Oregon Releases Data on New Motor Voter Program
The Oregon secretary of state’s office has released new data on automated voter registration activity and ballots returned—Oregon conducts elections entirely by mail—since automated registration began Jan. 1. These are the first cumulative reports available since the close of registration to vote in last month’s primary.
Under the Oregon Motor Voter law, all individuals who complete a licensing or ID card transaction with the Driver and Motor Vehicle Services Division (DMV) are automatically registered to vote unless they opt out by returning a postage-paid postcard that the DMV sends to their home addresses. The postcard gives voters who do wish to register the opportunity to join a political party.

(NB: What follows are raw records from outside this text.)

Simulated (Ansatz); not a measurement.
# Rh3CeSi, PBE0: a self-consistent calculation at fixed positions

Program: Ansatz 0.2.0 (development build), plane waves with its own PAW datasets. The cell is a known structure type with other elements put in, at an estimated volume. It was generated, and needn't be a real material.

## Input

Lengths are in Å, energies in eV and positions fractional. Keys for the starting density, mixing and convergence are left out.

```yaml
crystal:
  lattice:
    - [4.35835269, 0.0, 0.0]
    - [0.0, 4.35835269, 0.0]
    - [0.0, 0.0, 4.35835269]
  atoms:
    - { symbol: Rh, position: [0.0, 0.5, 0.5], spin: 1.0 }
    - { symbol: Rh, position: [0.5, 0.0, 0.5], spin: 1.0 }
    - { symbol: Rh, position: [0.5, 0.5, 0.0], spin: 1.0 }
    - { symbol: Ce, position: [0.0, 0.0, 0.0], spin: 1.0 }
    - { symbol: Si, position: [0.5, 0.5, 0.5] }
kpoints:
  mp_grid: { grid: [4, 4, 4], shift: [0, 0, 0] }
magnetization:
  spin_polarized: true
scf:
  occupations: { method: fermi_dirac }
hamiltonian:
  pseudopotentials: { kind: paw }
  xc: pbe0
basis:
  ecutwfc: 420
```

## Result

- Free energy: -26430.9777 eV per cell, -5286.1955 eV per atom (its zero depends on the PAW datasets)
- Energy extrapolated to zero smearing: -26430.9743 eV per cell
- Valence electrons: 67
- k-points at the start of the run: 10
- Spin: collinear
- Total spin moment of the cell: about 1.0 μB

The law also provides the opportunity for retroactive registration of eligible but unregistered individuals who were entered in the state’s DMV database during 2014 and 2015, the two years before the program’s implementation.
Key findings of the data reports include:
- The secretary of state’s office forwarded 68,583 new registrants to counties for processing, of which 43,571 were eligible to vote in the May 17 primary election. Among processed registrants, 11,548 individuals (15 percent) returned a postcard to indicate a party preference, and 57,035 (77 percent) did not return a postcard and were automatically registered without a party affiliation.
- 4,627 people (or 6 percent of eligible registrants) returned a postcard opting out.
- Of 2,287,551 eligible voters in the state, 1,228,458 individuals (54 percent) returned their ballots in time to be counted for the May 17 primary election.
- Of the 43,571 individuals registered under automated voter registration and eligible to vote in the primary, 8,135 (19 percent) returned a ballot.
To identify potential new registrants, the secretary of state’s office analyzed 275,663 DMV transactions of eligible individuals. Nearly a third of those individuals were identified as unregistered and were referred for automatic registration.
Samuel Derheimer is a manager and Keara Castaldo is a research associate for election initiatives at The Pew Charitable Trusts.